“tail -f | iconv -fsjis” does not output anything

buffertail

I want to tail -f a file, but its content is in sjis encoding, so I need to have it converted to the native (utf-8) encoding of my terminal.

When I do

tail -f x | iconv -fsjis

there will be no output. As

tail x | iconv -fsjis

does work, at first I thought it was a buffering issue, but trying unbuffer and stdbuf as described on Turn off buffering in pipe did not help.

In fact, even after more than 10k of data were added to x, there would be no output, so I guess it is not a buffering issue (buffer is 4k, if I'm not mistaken), but iconv will only start outputting when it receives an EOF.

So how can I tail-follow my sjis encoded file?

Best Answer

(take this with a pinch of salt) As far as I remember, the problem lies in the way libiconv works. Multi-byte encodings need a state machine to decode them, and libiconv prefers to receive entire characters, so you can't just give it half a character in one function call and the other half in the next.

I can think of another two solutions, one is a good out-of-band method, the other is an in-band hack.

Change Terminal Emulator encoding (out-of-band): one is to change the character encoding in your terminal emulator, so its native encoding is Shift JIS. I just checked konsole, and is supports this. From the menu, View→Character encoding→Japenese→sjis. You can then just tail -f the file, and konsole will take care of decoding the multibyte characters and matching them up to font glyphs.

Transcode terminal encoding on the fly (in-band; best): courtesy of Gilles, who reminded me of luit after a very long time. Use luit, which should have come with your XOrg distribution (on Debian, it's package x11-utils). Use it like this:

$ luit -encoding SJIS -- tail -f x

This will make the terminal transcode SJIS to/from your terminal encoding, and run tail -f x. The downside of luit is that it doesn't support the wealth of encodings supported by libiconv. The upside is it's available almost everywhere.

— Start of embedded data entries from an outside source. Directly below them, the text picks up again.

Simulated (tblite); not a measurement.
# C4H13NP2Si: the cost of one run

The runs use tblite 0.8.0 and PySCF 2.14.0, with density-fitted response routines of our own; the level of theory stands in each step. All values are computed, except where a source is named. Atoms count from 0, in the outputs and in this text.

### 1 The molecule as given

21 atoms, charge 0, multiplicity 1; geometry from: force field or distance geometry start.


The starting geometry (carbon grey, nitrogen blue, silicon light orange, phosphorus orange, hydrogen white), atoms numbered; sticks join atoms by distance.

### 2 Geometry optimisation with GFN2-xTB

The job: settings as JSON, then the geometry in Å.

Transcode terminal encoding on the fly (in-band; hack): ttyconv is a hack I wrote many years ago (initially in C, later redone in Python) which uses libiconv to transcode terminal I/O. It spawns a new pseudoterminal and (a) transcodes the characters you type from your local encoding into the remote encoding, and (b) transcodes the characters you receive from the remote encoding to your local encoding. I used it to talk to servers that used encodings not supported by the standard Linux terminals. Please note that all of the remote encodings I tested it with were single-byte encodings, so I can't guarantee it'd work for Shift JIS. I don't often find call to use it these days, with most systems switching to Unicode.

This is how you would use it:

$ ttyconv -rsjis -- tail -f x

The downside of ttyconv is that I wrote it, no-one uses it but me, it's probably full of bugs. I excel at this. The upside is that it uses libiconv, so if your encoding is unusual, it's your best bet. At last count, ttyconv --list supports 100 encodings.